One thing that I love to do other than watch and write about movies is surf, and I don’t mean on the internet. I love going to the beach and riding the ocean waves on my 9 foot long board. It's one of the most relaxing and exciting things ever, except when the waves are really big, and you totally get pounded by them, that’s just fun.
Since it's summer, I thought it would be cool to create a list of 5 of my favorite movies about surfing. These are movies I highly recommend to all of you, to witness the greatness and power of surfing for yourself. I have provide trailer and footage for these films for you to watch.
The Endless Summer
Let me start you off with the movie that started it all. The Endless Summer is one of the first and most influential films of the surf movie genre. In my opinion every surfing movie and documentary ever made was inspired by this film.

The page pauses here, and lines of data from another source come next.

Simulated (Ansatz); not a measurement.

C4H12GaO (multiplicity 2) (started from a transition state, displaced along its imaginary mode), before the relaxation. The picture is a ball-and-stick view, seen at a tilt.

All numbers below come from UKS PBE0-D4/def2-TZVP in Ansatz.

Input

Directed by Bruce Brown this film follows two surfers on a trip around the world exploring new surf spots and introducing the sport to those that may have not heard of it. The title of the film conveys the idea that if a person had enough time and money it would be possible to follow the summer season around the world, which would give that person traveling an endless summer.
This film inspired surfers to travel the world, to find the perfect wave. It also introduced the sport to several different countries, that hadn’t heard of surfing before.
The Endless Summer 2
I consider Bruce brown one of the best documentary filmmakers of all time. The guy changed the way documentaries were be made. The Endless Summer 2 is his 1994 follow-up movie. In this sequel, we follow two new surfers as they retrace the same waves from the surfers of the first film. This time we see how much surfing has grown in popularity and evolution the sport. The first movie only had the classic longboard surfing style. In the sequel one of the surfers ride a shortboard, which was created in the time between the two movies, we also see other evolutions of the sport such as windsurfing and bodyboarding. The film shows us how far surfing has spread, with footage of surf sessions in France, South Africa, Costa Rica, Australia Bali, Java, and Alaska.
This is the only non-documentary film on the list. North Shore is a classic 80’s movie that I grew up with. The film follows a teenager who wins a surfing contest in a artificial wave tank in Arizona. He uses his winnings to fly to Hawaii for the summer to try and become a professional surfer. Rick quickly finds out he has neither the skills nor the attitude to make it on his own in Hawaii. He gets introduced to a “soul surfer”, who teaches him the ways of the surf.
This movie is the surfing version of The Karate Kid which is why I think I enjoy it so much. I never learned karate but I learned how to surf. The film has got some great characters in it. My favorite character is Turtle who befriends the main character. He is the comic relief of the film.
Step Into Liquid
Step into Liquid was directed by Dana Brown, son of Bruce Brown who I talked about above. He follows in his dads footsteps as he documents surfing footage from Oahu's North Shore, where the legendary Pipeline inspires this classic quote, "It's so scary, maybe you die a little." The film is full of great personal stories, and takes the viewer through some places you would never have thought people would go surfing.
The people that we meet in the documentary is one of the most interesting aspects of the movie. There are some pretty insane and inventive people out in the world when it comes to surfing.
This film follows the industry's best big wave surfers as they travel the world searching for the largest waves that the ocean has to offer. The journey spanned 18 months, 6 continents and produced up to 70 foot waves… Awesome.
This movie is the most extreme surfing film I have ever seen and it opens up with one of the greatest opening sequences in a movie ever. It shows you the evolution of a massive wave unlike anything you have seen before unless you have seen this movie. The rest of the movie takes you on a fast paced big wave adventure where you get to see these men and women take on some of the biggest waves imaginable. And some of the worst wipeouts ever recorded. For surfers and non-surfers alike, this movie must be seen to be believed.
This is my favorite of them all. Riding Giants traces the origins of surfing and specifically focuses on the art of big wave riding. Some of the featured surfers are Greg Noll, Laird Hamilton, and Jeff Clark, and surfing pioneers such as Mickey Munoz.
The film begins with a very cool historical overview of surfing, starting at its Hawaiian beginnings, then moves on to focus on the dangerous lure of big wave surfing (surfing waves that can reach up to 70 feet). There are three surfers who are featured in this multi-generational evolution of surfing. They are Greg Noll known as a fearless big wave rider during the 1950s and 60s; Jeff Clark who discovered Mavericks in Northern California and surfed there alone for years; and Laird Hamilton, the contemporary surfer who brings tow-in riding to the limelight.